About WAMM

Good News!

by Frieda Gardner, WAMM

Good news always surrounds us, though at times it seems invisible. As I write, three dismal events are ongoing: the Bush "inaugurauction," John Ashcroft's weird performance as a civil-rights saint, and some commission's meeting, designed to put a happy face on the stolen election of 2000.

Non-events are disheartening as well. Clinton has left Leonard Peltier unpardoned. Our liberal senators, Wellstone and Dayton, have cautiously refrained from walking out with the Black Caucus in protest of Florida's electoral votes. Al Gore has not renounced his support of capital punishment or a missile "defense" system. And the acerbic voice of candidate Nader is nowhere to be heard.

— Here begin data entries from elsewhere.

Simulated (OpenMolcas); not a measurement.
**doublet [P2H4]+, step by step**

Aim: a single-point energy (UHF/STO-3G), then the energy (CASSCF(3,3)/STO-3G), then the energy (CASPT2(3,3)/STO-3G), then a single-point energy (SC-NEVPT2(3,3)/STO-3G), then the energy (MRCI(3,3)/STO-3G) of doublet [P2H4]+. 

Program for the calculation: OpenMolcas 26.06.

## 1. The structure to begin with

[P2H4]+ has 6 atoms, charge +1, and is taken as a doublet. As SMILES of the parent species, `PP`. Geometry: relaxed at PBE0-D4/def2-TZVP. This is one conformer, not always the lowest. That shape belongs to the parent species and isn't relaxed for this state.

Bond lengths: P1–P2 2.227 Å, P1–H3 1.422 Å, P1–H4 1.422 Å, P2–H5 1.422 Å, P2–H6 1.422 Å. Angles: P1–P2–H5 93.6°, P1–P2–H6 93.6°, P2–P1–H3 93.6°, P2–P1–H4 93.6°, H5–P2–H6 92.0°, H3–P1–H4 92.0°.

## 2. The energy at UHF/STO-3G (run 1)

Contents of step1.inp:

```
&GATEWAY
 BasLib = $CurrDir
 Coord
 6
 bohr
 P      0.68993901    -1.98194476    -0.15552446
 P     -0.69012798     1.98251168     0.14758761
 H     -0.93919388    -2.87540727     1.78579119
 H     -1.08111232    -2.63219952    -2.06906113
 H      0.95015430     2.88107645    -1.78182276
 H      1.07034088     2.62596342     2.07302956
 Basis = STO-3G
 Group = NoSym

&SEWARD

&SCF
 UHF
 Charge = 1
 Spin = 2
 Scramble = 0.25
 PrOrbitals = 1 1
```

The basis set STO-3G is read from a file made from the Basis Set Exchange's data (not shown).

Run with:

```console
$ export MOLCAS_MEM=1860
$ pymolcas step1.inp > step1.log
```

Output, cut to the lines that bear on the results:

During such rough times, and in the dead of winter, it is worth sitting down--preferably with political friends and over food--to bring the good news back to the light.

Remember what we do in an average month, whether or not we get paid for our meetings, demonstrations, mailings, phone calls, planning and dreaming--all in the midst of family life, romance, snow shoveling, meditating. Of course it is never enough. And of course we cannot know what enough is.

Bring your s/heroes into the room, or turn to those sitting next to you. The ones who founded and sustain WAMM. Those young people whose first demonstration started over Highway 55 and continued in Seattle and downtown Minneapolis. The person who said, "I can only work for Mumia this year," and did. The woman who has steadily been there from her days in the Women's International League for Peace and Freedom through last week's protest against the Iraq sanctions. The organizers of the Welfare Rights Committee.

In the face of powerful, pervasive, restlessly energetic capitalism, in a country where only nine percent of the population believe there is such a thing as "too much wealth," think about the strength and imagination it takes to be in it for the long haul, especially if you are poor, and/or African American, and/or Hispanic American, and/ or, and/or . . . Before you leave the room, congratulate yourself.

Look at all the newsletters and solicitations that clog your mail. Run down a mental list of all the small organizations--local, national, global--that work for peace and justice, that resist and reinvent. These groups don't make the morning paper, until, of course, after years, they win the Nobel Peace Prize, or a grant from MacArthur or McKnight.

Bring out your art: the lines, images, scenes, and notes, as important as air and water. (Today I gather Grace Paley, who speaks of "inventing the present," June Jordan, Goya, Yehuda Amichai, the Israeli poet of "Wildpeace," and the Southside Family School's social-justice musical comedies. And I recall Gramsci's motto: "pessimism of the intellect, optimism of the will.")

Think of yourself as belonging to the necessary, hope-inducing good news of the long winter.